Appreciate the importance of individuality
By JACKIE CUMMINGS
Yes, I’m a bit eccentric. This is not new news to anyone who has spent more than five minutes within a 500-foot range of me. I am loud, fanatical, and oftentimes, a bit overdramatic.
People either like that about me or they don’t. But either way, I haven’t changed.
In today’s diverse society, one would think acceptance to be a growing trend, yet I see more of an increase in intolerance than in acceptance. This disturbs me. Have you ever heard the phrase “It takes all kinds”?
Seriously, people. It does.
I can’t imagine what the world would be like if everyone was like me. Nobody would ever be able to drive (due to lost car keys), everyone would be too afraid to fly on airplanes (putting the airlines out of business and sharply diminishing intercontinental exploration) and nothing, I mean nothing, would remain of the world’s vast coffee supply.
Does that sound fun to you?
I love that my friends and family are complete opposites of me. My sister loves NASCAR, my best friend is the biggest homebody I know and my favorite co-worker snacks on soybeans because she actually LIKES them.
And while these are things I’ll never understand, or enjoy myself, they give me something to think about and appreciate in all of them.
I do enjoy similarities with many people in my life, too. Most of my closest friends and I share common tastes in music, food and entertainment options. Yet, often enough, I will order something at a restaurant or suggest an outing idea, and one of them will immediately give me a look that suggests I’ve just made the most ridiculous request they have ever heard.
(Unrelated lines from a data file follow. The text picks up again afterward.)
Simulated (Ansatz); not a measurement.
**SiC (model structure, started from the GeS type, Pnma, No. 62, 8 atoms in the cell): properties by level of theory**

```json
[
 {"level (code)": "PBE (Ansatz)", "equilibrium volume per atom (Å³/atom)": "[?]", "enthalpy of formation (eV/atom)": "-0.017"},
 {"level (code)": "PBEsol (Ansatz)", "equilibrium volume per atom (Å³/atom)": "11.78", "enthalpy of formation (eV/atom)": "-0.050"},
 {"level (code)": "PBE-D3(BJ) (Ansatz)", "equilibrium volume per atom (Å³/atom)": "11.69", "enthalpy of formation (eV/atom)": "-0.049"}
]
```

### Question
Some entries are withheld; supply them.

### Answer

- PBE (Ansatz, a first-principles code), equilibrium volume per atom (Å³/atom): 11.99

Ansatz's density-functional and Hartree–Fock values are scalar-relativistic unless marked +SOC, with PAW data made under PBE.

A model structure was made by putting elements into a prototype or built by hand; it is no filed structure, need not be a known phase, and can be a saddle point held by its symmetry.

You know what I do then? I laugh. And what would the world be without laughter, after all?
My eccentricity can be measured only by putting it up against somebody else’s calm and methodical way of living. Therefore, I wouldn’t be viewed as eccentric at all if everyone else was as batty and off-the wall as some say I am.
Which I never deny.
It’s true that some people just don’t click due to a vast difference in opinion and lifestyle. I understand that. But simple judgment based on a five-minute experience with someone is by no means giving any value to the many other facets that person may possess.
I would much rather go through life being the only person who gets funky in her car to Neil Diamond songs. I mean, if everyone thought they were a Cracklin’ Rosie, then where would my close, personal relationship with Neil be?
Hopefully, in time, more people will begin to appreciate and value the importance of individuality in our society. Without it, the world would be only one flavor instead of 31, and I don’t know about you, but I don’t think I could settle on one flavor of ice cream for the rest of my life.
I guess if I had to, it would be Neapolitan. It has a little bit of something for everyone. Kind of like me.
Individualism is not something I have always desired for myself. In the first grade, many of the students in my class were Jewish, so when Rosh Hashanah came around, I told my teacher that I was Jewish, too.
You wouldn’t believe the look on my mother’s Episcopalian face when she came to the next parent-teacher conference and was greeted with a Shalom!